BARCELONA, Oct 20 (Reuters) - Glencore’s efforts to reduce debts to turn around its share price will limit its ability to do deals on coal assets and its absence is expected to slow consolidation in the depressed sector.
As the largest shipper of thermal coal, Glencore has been omnipresent in deals concerning assets in the sector, where a glut of supply has sent prices to multi-year lows, prompting expectations for a wave of consolidation among miners.
This changed in September, however, when Glencore succumbed to shareholder pressure and announced plans to reduce its debt to $20 billion from the current $30 billion, including a share issue and asset sales.
“Glencore, if they had been financially powerful, would have accelerated the consolidation of the thermal coal industry,” a trader at a mining company said.
Glencore declined to comment on its ability to make acquisitions.
The mining and trading company’s overhaul is expected to tie its hands on even the most attractive of deals, shrinking the pool of potential buyers of coal assets, which was already suffering from a withdrawal of investors conscious of the environmental impact of coal power.
“At the moment they’re (Glencore) focused on sorting out their own house. It’s good news for anyone else who is a buyer, it’s one less significant natural buyer in the market,” Neil Passmore, chief executive of corporate finance advisory firm Hannam & Partners, said on the sidelines of the Coaltrans world coal conference in Barcelona.
“If you’re a seller it’s bad news. Your shortlist of people who can move quickly, and are probably always there at some sort of price - one of those guys is now largely out of the market.”
Traders said that prior to its plan to cut debts, Glencore was in competition with X2 Resources - the private equity fund set up by former Xstrata boss Mick Davis - for coal assets including Rio Tinto’s Australian Hunter Valley Operations and Mount Thorley Warkworth mines.
“Without Glencore there, obviously the competitive tension is much reduced and I would assume that Mick Davis and his bankers are already in discussion with Rio,” a trader said.
“Without the realistic prospect of Glencore bidding in competition then presumably X2 is able to be a bit more aggressive with their pricing.”
Glencore’s last deal before its debt-reduction plan kicked in was the acquisition of Vale’s Australian Integra coal mine with Bloomfield Group in August.
The unprecedented shareholder pressure over the past six months at Glencore has cautioned its private rivals to think twice before going public or amassing large physical assets.

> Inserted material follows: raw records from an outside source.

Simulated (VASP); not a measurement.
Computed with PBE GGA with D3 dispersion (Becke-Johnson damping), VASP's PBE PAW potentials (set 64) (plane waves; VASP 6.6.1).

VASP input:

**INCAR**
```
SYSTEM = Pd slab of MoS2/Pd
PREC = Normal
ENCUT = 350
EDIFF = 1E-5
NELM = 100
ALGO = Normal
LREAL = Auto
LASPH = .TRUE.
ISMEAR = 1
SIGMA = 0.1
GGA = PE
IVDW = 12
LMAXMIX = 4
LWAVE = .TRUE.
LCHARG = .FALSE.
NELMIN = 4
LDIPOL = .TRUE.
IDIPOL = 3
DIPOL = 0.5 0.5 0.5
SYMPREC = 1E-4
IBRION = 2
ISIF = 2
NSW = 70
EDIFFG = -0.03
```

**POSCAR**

Privately held trade houses Vitol, Trafigura, Mercuria and Gunvor are not as asset-heavy as Glencore, focussing instead on their core trading activities.
This month Trafigura and Vitol raised over $10 billion via syndicated loans but the funds were not expected to be used on any large asset acquisitions.
“I’m sure that Trafigura and Vitol are not going to go out buying assets, I’m sure they’re just raising funds to shore up their core businesses, the trading business,” a mining-focussed private equity investor said.